In retrospect this just might have been one of the first “selfies” … or at least mine. You might be interested in knowing that I no longer have the ironing board, the vibes.. and all of that hair.

 


littlelock

 

 

Here’s my very first professional recording as a 13-year-old singer. Can you believe it?

Lock Stock & Barrel

      click PLAY button to play

 

 

 


Leiber & Stoller

Jerry Leiber & Mike Stoller, 1996

 

I do not even know how to begin to express the amount of respect and gratitude I have for Jerry and Mike. I met them in the early sixties when I was working at Bell Sound Studios which was one of the busier recording studios in New York. My job was setting up the studios for recording sessions and assisting the engineers during the sessions. Leiber and Stoller were one of Bell Sound’s biggest clients.

One day they were recording with a large orchestra and the piano player couldn’t play the part properly. I offered to overdub it (add it afterwards) once they dismissed the orchestra. After I played it, they asked me to come to work for them and play on all of their recording sessions. That very minute was the birth of my recording career. I actually remember that I sensed my musical journey was about to start. I stayed up all night thinking about the possibilities that lie ahead. I stayed at Bell Sound long enough to train someone new and then I went to work for Jerry and Mike.

Their office was located in the famous Brill Building, right in the heart of New York’s theater and music business district. It was interesting to me because I knew that this area of about fifteen or twenty square blocks was going to change my life forever. As I walked to their office I remember thinking to myself what a great opportunity this was, and I was going to make sure that I was ready for it in every way.
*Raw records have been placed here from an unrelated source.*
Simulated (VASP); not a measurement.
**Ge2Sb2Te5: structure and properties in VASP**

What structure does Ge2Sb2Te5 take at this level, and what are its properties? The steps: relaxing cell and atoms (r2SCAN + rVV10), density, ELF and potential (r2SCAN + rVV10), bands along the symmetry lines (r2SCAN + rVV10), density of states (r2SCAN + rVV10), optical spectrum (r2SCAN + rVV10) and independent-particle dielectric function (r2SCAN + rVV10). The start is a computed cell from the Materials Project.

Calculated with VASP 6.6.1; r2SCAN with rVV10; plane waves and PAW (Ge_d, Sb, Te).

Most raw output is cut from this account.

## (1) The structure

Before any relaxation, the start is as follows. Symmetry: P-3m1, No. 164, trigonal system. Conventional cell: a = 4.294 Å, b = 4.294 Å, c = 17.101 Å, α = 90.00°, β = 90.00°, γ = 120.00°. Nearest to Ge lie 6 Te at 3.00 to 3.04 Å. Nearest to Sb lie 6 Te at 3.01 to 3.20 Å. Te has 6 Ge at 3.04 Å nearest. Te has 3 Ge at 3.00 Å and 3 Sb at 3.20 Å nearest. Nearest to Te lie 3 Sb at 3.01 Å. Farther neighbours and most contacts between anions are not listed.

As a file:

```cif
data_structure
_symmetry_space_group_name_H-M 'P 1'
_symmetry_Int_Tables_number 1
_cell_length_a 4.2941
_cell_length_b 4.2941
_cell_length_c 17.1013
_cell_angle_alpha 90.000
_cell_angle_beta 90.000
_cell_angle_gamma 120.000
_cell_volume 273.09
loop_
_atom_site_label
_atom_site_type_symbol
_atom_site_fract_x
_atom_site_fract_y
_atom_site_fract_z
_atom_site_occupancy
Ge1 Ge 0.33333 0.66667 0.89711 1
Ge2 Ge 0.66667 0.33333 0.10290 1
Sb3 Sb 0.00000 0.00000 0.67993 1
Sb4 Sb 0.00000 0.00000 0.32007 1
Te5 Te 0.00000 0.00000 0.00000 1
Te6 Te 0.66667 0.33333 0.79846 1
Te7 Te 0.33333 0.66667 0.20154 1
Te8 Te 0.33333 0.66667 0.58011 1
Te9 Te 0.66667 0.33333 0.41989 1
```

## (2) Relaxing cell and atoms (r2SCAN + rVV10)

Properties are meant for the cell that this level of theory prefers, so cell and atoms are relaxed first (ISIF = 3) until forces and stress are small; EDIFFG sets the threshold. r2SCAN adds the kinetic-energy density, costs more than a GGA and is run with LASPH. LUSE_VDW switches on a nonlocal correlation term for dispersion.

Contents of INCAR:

I showed up at their office and began to learn from the minute I got there. I watched them as they rehearsed various recording artists and prepared for upcoming recording sessions with the arrangers. It was like going to high school and college at the same time. I learned something new every day just being around their office. These guys were unbelievable. Mike would play the piano and Jerry would sing. There was a creative ambiance in that office that was just magic, and lucky me every day I got to watch the magic show.

Before long I was playing on lots of sessions in many different styles of music. I had a lot of on the job training. The arranging started to happen as I got interested in and learned more about the process of making records. I found it to be absolutely fascinating and creatively fulfilling. It let me execute the musical ideas I was hearing in my head that just playing piano did not allow me to do. While I was living in New York, I was fortunate enough to work with some of the finest musicians in the business.

In 1967, I moved to Los Angeles and started working almost immediately on records. Movies and TV started to happen a few years later. I have said many times that whatever success I may have attained, or whatever awards hang on my wall, there can never be enough words to say thanks to Jerry Leiber and Mike Stoller for helping a young kid piano player from Brooklyn chase his dreams. The truth is … I’m still dreaming.

Jeff Barry & Ellie Greenwich

When I left Bell Sound Studios to work for Leiber and Stoller I met Jeff and Ellie who were writers signed to Trio Music their publishing firm. They were writing hit songs and making hit records, and I became their arranger and pianist on many of them. Ellie sang back-up on many of the records as well. She had a great sound and real good musical instinct. Whenever I worked with them we always had a lot of fun together.

barrygreenJeff was great in the control room. He was very professional and had real good focus and knew exactly what he wanted to hear. This made it easy for the arranger and musicians to give him what he wanted. There were many times I walked out of a recording session we had just finished and I could not stop singing the song we had just recorded. That was Jeff’s secret weapon. He really knew how to write songs people could remember and wanted to walk around singing.

I have said in many interviews and lectures that I have given that I learned so much about making records from Jeff Barry. What I learned from Jeff is something that you do not learn in any school anywhere. He taught me how to throw away the rules and go for the ‘feel.” We were recording Connie Francis for MGM Records and had been in the studio for about two hours working on one song. Jeff said he loved what we were playing but he was not happy with the sound of the kick drum (bass drum back then). The drummer tried everything he knew to make it work.

Jeff was looking for something that he could not describe to us. He gave the band a break. On the break, Jeff was walking around the lounge with a timpani mallet in his hand banging on everything he could find that could perhaps give him the sound he was looking for. A desk drawer, a chair, a pillow etc. I actually remember him taking a Manhattan phone book and trying it also. About fifteen minutes later he said “Artie bring the band back in. I’ve got it.”

Jeff walked into the studio with a plastic trash can which he had emptied. He turned it over and hit it with the mallet. It was just the sound he was looking for. It sounded great. It had a deep tone and it had enough attack to it so it would punch through the guitars and bass. He knew exactly what he wanted to hear. We made another take or two and Jeff ended the session. He was delighted. On that day I learned a very valuable lesson. Never stop reaching for and trying new things, and never ever settle. Stay creative. Sometimes a musical problem can be solved in a very unorthodox way.

After all these years I still think back to that session and with a smile I thank Jeff for the unorthodox, but very valuable lesson. Although we have not worked together in quite a long time, we have remained friends and still stay in touch. He is also one of the nicest people I have ever met in the music business.